The U.S.-China Tariff War Fuels Fears of Recession and a Bear Market

The ongoing tensions in the U.S.-China tariff war are fueling the risk of recession and a bear market for major economies around the world. As of the time of writing, the situation between the two nations is as follows; Trump has slapped China with a total of 145% tariffs so far, and China keeps retaliating, with the latest tariff figure standing at 125%. Experts predict that the likelihood of a recession is rising with each passing day. However, Treasury Secretary Scott Bessent tried to pacify the critics by saying that more than 75 countries had lined up to start trade negotiations with the U.S.

U.S. stock markets rattled yesterday, following a strong rally on April 9, when Trump announced a 90-day pause on most reciprocal tariffs. The S&P 500 index (SPX) slid 3.46%, the Dow Jones Industrial Average (DJIA) dropped 2.50%, and the tech-heavy Nasdaq (NDX) ended the day down 4.31% on April 10. Meanwhile, the 10 Year Treasury yields fell slightly to 4.44%, following cooler-than-expected inflation figures for March.

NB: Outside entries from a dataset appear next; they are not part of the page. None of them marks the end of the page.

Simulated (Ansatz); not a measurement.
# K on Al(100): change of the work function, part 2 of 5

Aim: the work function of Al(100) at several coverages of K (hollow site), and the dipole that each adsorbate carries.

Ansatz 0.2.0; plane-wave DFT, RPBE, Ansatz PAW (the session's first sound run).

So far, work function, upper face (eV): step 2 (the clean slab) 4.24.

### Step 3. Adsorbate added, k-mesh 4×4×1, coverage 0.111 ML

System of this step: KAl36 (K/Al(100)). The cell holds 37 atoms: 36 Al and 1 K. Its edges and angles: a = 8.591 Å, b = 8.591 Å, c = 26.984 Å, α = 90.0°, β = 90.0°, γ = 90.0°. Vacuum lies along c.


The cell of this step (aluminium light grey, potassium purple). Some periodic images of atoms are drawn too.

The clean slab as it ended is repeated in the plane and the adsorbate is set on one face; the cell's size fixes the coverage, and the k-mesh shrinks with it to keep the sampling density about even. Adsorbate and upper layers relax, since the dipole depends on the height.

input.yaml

Here’s What Experts Are Saying About the Tariffs

Trump’s 90-day tariffs pause exempted Chinese imports and did not apply to imports from Mexico and Canada, the top three U.S. trade partners. Imports from Mexico and Canada remain subject to 25% tariffs unless they comply with the US-Mexico-Canada Agreement (USMCA). These trade tensions have prompted Goldman Sachs (GS) to estimate a 45% chance of a recession in the U.S.

Adam Hetts, global head of multi-asset at Janus Henderson, said yesterday, “Recession risk is much, much higher now than it was a couple weeks ago.” Meanwhile, Home Depot (HD) co-founder Ken Langone is the latest to blast Trump’s reciprocal tariffs, which includes 46% import duties on Vietnam and 34% tariffs on China. In an interview with the Financial Times, Langone said, “I don’t understand the goddamn formula… I believe [Trump’s] been poorly advised by his advisers about this trade situation — and the formula they’re applying.”

Trump Sees Hope of a China Deal

Beijing’s retaliatory efforts have angered the U.S. administration, as China is the only country to counteract with such heavy tariffs. However, President Trump has shown hope that a deal with China could soon be on the table, while still believing that China has “really taken advantage” of the U.S. for a long time. The President told reporters yesterday that the countries could get along very well and that he has high respect for Chinese President Xi Jinping. He is hopeful that the two countries could reach a solution which will be “very good for both countries.”

It is important to note that these tariff negotiations could prolong until June, since Trump has set a 90-day period for the talks. Until then, the markets are expected to remain jittery, with the possibility of entering a bear market.

Is SPY a Good Buy Right Now?

Analysts have a Moderate Buy consensus rating on the SPDR S&P 500 ETF Trust (SPY) based on 412 Buys, 84 Holds, and eight Sell ratings. Furthermore, the average SPY price target of $616.20 per share implies 17.5% upside potential. Year-to-date, SPY stock has lost over 15%.